Eager for a reason to skip a mandatory school event and its terrible, unflattering uniform, Kat agrees to stay with the ship as the muse for the new collection. She becomes friends with the aliens aboard and invested in the survival of the fashion brand and her new friends’ careers and lives. But the more she is exposed to the demands of the fashion industry of the galaxy, the more she finds it exploitative and exclusionary, favoring impossible, over-the-top designs meant to flatter a single species, to which the entirety of the galaxy aspires, despite their varied anatomies. As the industry bigshots turn against Madam Xanis and her team, the line and their part in the competition become about more than winning, more even than presenting a trendsetting style or the survival of the company—it becomes about normalizing and idealizing diversity and clothes meant to fit each individual instead of a single aesthetic based on the anatomy of a single species.

Made an influencer overnight on the galaxy’s version of Instagram, Kat challenges the norms by posting her unedited photos and photos that include those whom the fashion industry has deemed ugly—a clear and inimitable example of rebellion that young readers can follow.

The galaxy around the story is well-developed, interesting, and unique. The fashion competition honors a deceased designer, who has been or almost been deified by her species (Madam Xanis’ and the species that sets fashions for the galaxy) and by the galaxy. There are creative technologies that allow for interspecies interaction and the visitation of different species to others’ homeworlds. There are companies and corporations with their own hierarchies and motives. There is a system of laws that seems to reflect the Star Trek’s Prime Directive. Earth is a “banned planet,” a “Pre-Spacefaring Civilization,” deemed not ready for interaction with other species, a ban enforced by the Galactic Traffic Alliance. There is a class system that reminds me a touch of Firefly’s with the Outer Rim planets being mainly low and working class and rarely interacted with by the other planets despite ships’ making speedy travel accessible; Kat pretends to be from a mining ship in the Outer Rim, her new friends trusting in the galaxy’s lack of awareness about that region to hide her species—and—SPOILERS AHEAD—this works! Kat is never called out as being from a banned planet. 

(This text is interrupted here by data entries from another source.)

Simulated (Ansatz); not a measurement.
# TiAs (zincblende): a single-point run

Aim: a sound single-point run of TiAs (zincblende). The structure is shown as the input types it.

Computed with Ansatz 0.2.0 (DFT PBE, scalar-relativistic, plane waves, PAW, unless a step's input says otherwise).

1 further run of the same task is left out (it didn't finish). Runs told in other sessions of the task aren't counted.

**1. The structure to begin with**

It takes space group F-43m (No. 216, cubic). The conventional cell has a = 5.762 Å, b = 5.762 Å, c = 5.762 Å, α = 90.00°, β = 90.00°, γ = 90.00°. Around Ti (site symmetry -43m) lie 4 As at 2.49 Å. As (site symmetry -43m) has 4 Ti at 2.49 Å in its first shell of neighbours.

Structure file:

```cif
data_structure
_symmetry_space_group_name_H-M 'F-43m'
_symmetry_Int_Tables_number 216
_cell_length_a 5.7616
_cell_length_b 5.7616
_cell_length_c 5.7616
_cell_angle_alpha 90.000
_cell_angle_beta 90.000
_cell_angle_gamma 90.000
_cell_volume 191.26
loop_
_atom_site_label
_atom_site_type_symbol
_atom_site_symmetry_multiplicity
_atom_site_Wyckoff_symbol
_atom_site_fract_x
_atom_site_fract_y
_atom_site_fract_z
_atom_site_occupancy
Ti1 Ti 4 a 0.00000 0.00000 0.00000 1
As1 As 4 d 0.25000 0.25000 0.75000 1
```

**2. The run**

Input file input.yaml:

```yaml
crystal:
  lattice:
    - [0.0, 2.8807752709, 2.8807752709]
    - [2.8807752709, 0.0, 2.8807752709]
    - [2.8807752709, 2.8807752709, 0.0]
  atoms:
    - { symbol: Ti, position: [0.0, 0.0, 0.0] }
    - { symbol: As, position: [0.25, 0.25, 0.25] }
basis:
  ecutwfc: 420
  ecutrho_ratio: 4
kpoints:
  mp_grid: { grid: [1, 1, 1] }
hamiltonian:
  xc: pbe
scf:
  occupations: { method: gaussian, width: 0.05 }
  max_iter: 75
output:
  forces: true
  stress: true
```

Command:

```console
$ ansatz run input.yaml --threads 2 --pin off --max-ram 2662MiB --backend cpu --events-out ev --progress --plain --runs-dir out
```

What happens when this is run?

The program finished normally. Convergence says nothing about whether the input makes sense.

The characters aboard Madam Xanis’ ship are likable and three-dimensional—Kat especially—but during the fashion competition itself, I found it very difficult to keep track of the other players and their fashion lines. Two besides Xanis felt like characters with personalities; the other four I found fairly interchangeable. I had to do some searches in my e-book and bookmark their walks on the runway to follow the evaluations of the judges later and pair those evaluations to the outfits and to the designers—because I did choose a favorite on the runway, and I wanted to know how that designer—not just how Xanis—faired in the competition.

The story’s ending is not a fairy tale with lessons learned and taken to heart by all but rather a new path forward for the fashion house, a restructuring of their company around diversity and a new alliance and mission. Though the story wraps up well, Hamid has left herself open to exciting sequels and a return of the diverse and forward-thinking cast. 

While diversity, equity, and inclusion policies are being threatened and eliminated by those companies and organizations that marginalized communities had come to view as allies, this is a fun story to challenge those against such programs.